The European Union is set to open formal talks with Turkey on a new chapter amid growing skepticism and dismay over the EU reforms and policies toward Greek Cyprus. Some experts say the accession talks need to be speed up
Turkey will take another small step toward European Union membership Monday despite its much-criticized policy on Greek Cyprus and some European reticence to accept a large, mainly Muslim nation.
The EU will open formal talks with Turkey on environmental issues, the 12th of 35 policy chapters that any candidate nation must successfully negotiate prior to membership. But some analysts say this is more wheel spinning than progress.

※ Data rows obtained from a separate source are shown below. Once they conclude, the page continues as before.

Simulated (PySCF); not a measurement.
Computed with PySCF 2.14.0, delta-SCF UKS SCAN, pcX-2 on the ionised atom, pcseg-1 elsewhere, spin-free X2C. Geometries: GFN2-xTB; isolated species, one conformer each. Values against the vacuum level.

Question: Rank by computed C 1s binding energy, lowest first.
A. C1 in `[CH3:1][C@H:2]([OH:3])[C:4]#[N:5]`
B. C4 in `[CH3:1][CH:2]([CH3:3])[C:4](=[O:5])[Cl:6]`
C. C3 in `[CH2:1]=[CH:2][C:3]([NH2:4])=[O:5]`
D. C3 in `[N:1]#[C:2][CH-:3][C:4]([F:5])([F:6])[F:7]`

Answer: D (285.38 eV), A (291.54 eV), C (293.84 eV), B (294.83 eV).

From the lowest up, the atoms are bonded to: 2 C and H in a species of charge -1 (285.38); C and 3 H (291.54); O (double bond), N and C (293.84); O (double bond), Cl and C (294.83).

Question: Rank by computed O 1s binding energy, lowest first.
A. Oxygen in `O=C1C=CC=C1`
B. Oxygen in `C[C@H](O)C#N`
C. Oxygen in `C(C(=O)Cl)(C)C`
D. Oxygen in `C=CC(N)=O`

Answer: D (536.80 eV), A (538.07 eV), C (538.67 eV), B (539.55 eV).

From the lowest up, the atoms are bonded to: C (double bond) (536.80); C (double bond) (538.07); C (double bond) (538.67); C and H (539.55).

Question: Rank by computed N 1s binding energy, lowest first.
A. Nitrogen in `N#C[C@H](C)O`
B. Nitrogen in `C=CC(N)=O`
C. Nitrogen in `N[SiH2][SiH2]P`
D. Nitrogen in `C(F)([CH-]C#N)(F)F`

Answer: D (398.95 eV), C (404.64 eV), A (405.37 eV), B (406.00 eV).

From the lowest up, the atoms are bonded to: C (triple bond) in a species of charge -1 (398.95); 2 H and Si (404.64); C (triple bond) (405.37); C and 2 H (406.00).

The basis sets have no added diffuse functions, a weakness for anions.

“The rhythm of the accession talks remains singularly slow,” said Didier Billion, a researcher at the Institute of Strategic and International Relations in Paris. Michael Emerson, an analyst at the Brussels-based Centre for European Policy Studies, is even less impressed.
“Some good spirit in the European Commission has decided to keep the process going along, but fundamentally it is blocked politically at the highest level and in the most fundamental way,” Emerson added.
Since Turkey officially opened membership talks in 2005, it has opened the 35 EU policy chapters at a rate of three per year. During that time, it has managed to successfully negotiate and close just one of those, the one dealing with science and research.
Eight chapters remain totally blocked due to Ankara’s stance over not opening its borders with Greek Cyprus, an EU member. The island of Cyprus has been divided since 1974, when Turkey intervened in response to an Athens-engineered coup in Nicosia aimed at uniting the island with Greece.
On top of this, there are more fundamental issues at play, with France, Germany and Austria among the EU nations that would prefer to give Turkey some kind of “privileged partnership” status rather than full-blown membership, an option rejected by Ankara.
French President Nicolas Sarkozy has led this lobby, which does not see Turkey as a European country. “We want Turkey to be a bridge between East and West,” Sarkozy declared in June.
Europeans are also very critical of the slow pace of internal reform in Turkey, which, unlike the Western Balkans nations, has no guarantee of eventual EU membership.
EU foreign ministers early this month stopped short of imposing further sanctions, though it was a very mixed scorecard with acknowledged progress in some areas, notably the normalization of relations with Armenia. “Progress is now expected without further delay,” the foreign ministers warned in a joint statement.
Greek Cypriot Foreign Minister Markos Kyprianou displayed his country’s frustration by announcing that his government would attach new conditions to five more unopened policy chapters, making a total of six.
Days later, there was more controversy when Turkey’s Constitutional Court banned the country’s pro-Kurdish Democratic Society Party, or DTP. The bloc has expressed concerns over the court’s decision, and a senior EU official has said the ban might also sabotage the Ankara government’s recent initiative aimed at giving more rights to the country’s Kurds.
Meanwhile, Croatia, which is much farther along the accession track than Turkey, will take another step Monday by successfully closing two more of the negotiating chapters, tipping it toward the halfway mark, with 17 of the 35 successfully completed and just a handful left to open.
Croatia’s path toward the EU has not been all smooth sailing, either. Slovenia blocked its progress for almost a year over a border dispute. The talks have started moving recently after the two nations agreed to put their dispute to international arbitration.
But Ljubljana has not yet ratified the deal and is continuing to block three chapters – on environment, fisheries and foreign and defense policy.
The EU also wants to see fuller cooperation from Zagreb with the International Criminal Tribunal for the former Yugoslavia, or ICTY, and more progress in the battle against corruption. Nevertheless, the European Commission has said it would be possible to complete the accession negotiations next year and fulfill Croatia’s ambition of joining the EU in 2011.